This week we have just a couple Whole Farm baskets. They contain a cucumber, an Ichiban eggplant, a buttercup squash, 2/3 lb. okra, 1/2 lb. small-medium bell peppers, and a dozen medium, Grade A eggs.
Now to the real news: exciting things have been happening at the farm this week! For one thing, we now have a tractor with a five foot wide tiller that can make quick work of planting preparation! Quick work of almost anything, really. The most-used phrase of the weekend was: “Can’t you use the tractor to do [whatever task at hand]?” With the new tractor, we prepared the ground on which the raised beds will be placed, tilled the entire fall field, leveled ground in various places, pulled broken limbs out of trees (a real nail-biter), and mowed grass. I say we, but my tractor certification level only allowed me to drive the tractor 20 feet in a straight line and raise and lower the bucket 2 feet. But still!
In other exciting news, shiitake mushrooms have begun emerging from the logs we inoculated in February. Logs from recently felled oak trees are one of the preferred substrates from which shiitake mushrooms grow. In Japanese, the “shii” of shiitake refers to a single species of tree, Japanese chinquapin (Castanopsis cuspidata), a member of the same plant family as oaks, on which shiitake mushrooms are traditionally grown. The second half of the word, “take”, means mushroom. When we were scouting for trees in the winter, we were having a hard time finding deciduous oak trees to cut, though we did fell one red oak. Sweet gum was another preferred species listed for shiitake cultivation, and we had much less trouble finding a sweet gum tree to sacrifice on behalf of future shiitake mushrooms. Interestingly, all of the logs that are currently producing mushrooms are sweet gum. Additionally, we started with a shiitake kit that included one type of shiitake from each of the three strains: cold weather, warm weather, and wide range. These strain designations refer to the temperatures at which the strains produce fruit (i.e., mushrooms), not the conditions in which the strains can live. Not surprisingly then, we have seen some fruiting from both our warm weather (Night Velvet) and wide range (WR46) strains, but none so far from the cold weather strain (Snow Cap). Given that this is our first flush of mushrooms and we have so few logs, it’s still uncertain whether we will have any to sell this year, but it was exciting news that had to be shared!
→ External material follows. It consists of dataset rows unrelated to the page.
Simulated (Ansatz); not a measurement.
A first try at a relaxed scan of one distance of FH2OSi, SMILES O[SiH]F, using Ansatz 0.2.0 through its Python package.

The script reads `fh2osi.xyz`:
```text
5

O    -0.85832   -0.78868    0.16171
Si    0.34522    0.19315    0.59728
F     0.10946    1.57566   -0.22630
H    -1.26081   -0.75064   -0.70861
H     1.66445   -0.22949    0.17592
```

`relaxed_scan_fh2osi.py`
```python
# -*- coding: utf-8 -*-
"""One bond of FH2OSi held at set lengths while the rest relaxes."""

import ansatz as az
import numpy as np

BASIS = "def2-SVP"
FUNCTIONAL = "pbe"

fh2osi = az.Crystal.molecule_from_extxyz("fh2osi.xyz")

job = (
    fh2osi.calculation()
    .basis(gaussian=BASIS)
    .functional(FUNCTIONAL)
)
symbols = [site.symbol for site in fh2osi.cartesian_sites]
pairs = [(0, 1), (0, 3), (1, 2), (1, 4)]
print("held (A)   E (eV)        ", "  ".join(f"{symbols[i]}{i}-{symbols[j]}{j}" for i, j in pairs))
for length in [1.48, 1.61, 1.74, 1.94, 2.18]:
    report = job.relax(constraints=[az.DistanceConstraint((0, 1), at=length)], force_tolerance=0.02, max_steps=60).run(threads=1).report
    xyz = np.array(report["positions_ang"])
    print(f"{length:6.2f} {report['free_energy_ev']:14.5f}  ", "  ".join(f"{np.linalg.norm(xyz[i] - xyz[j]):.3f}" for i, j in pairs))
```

We also pulled up all of the squash and pumpkins this weekend after coming to the realization that they were not going to become productive members of the farm. Even though planting winter squash in mid-summer in southwest Georgia was not a recipe for success, the winter squash (butternut) that we planted in spring did much better. Next year we may experiment with an earlier planting of some of the other winter squash (acorn, spaghetti, buttercup) as well.